Policy Gradients: REINFORCE from Scratch
Deep dive into Policy Gradient methods, specifically REINFORCE deriving the mathematical foundations as well as the implementation from scratch.
Deep Reinforcement Learning (DRL) enables agents to learn optimal decision-making through trial and error in high-dimensional state and action spaces.
Policy Gradient methods like REINFORCE directly optimize an agent’s decision-making strategy by adjusting the parameters of a policy network to maximize the cumulative reward.
REINFORCE is one of the simplest yet most fundamental policy gradient methods, making it an ideal starting point for grasping Deep RL theory, laying the fundamental groundwork for more advanced deep RL algorithms.
The Reinforcement Learning Objective
An agent interacts with an environment over discrete time steps.

At each step $t$ the agent observes the current state $s_t \in \mathcal{S}$, takes action $a_t \in \mathcal{A}$, subsequently receives reward $r_t \in \mathbb{R}$ and is transitioned to the next state $s_{t+1}$ by the environment.
The agent's behavior is defined by a stochastic policy $\pi_\theta(a|s)$, which gives the probability of taking action $a$ in state $s$, parameterized by $\theta$.

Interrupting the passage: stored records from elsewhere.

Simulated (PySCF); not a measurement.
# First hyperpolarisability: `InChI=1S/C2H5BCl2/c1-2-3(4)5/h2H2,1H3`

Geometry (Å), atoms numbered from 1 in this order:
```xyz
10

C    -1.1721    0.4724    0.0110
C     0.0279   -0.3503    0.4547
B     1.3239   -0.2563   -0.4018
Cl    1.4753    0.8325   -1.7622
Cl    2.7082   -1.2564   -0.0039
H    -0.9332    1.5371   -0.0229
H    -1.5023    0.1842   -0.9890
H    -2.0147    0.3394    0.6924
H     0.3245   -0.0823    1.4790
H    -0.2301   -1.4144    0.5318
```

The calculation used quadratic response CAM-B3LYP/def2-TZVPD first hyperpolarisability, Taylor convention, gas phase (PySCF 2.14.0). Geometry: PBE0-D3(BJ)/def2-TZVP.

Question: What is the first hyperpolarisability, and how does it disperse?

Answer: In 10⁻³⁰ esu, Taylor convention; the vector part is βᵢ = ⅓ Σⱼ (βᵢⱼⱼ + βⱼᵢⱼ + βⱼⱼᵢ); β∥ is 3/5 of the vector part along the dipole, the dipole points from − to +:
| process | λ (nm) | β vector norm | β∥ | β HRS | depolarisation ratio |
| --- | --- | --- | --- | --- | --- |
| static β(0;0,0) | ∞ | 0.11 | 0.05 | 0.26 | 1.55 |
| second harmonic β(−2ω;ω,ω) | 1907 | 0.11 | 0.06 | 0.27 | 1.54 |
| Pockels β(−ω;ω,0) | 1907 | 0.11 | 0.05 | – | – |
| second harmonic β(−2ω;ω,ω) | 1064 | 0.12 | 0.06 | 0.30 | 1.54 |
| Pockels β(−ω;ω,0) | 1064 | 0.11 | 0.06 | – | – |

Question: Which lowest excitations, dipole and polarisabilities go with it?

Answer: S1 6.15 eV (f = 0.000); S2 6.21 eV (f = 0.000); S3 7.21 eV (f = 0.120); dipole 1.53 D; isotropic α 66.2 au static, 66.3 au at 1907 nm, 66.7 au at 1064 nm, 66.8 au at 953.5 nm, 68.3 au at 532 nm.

From Rewards to Total Return
The agent’s objective is to maximize the total reward it receives over time, the return $G_t$. The return $G_t$ is the sum of rewards from time step $t$ onward:
$$G_t = r_t + r_{t+1} + r_{t+2} + \dots + r_T$$
But future rewards are often discounted. Why?
- Temporal Uncertainty: Future states and rewards are less certain (e.g., environment changes, agent timeout)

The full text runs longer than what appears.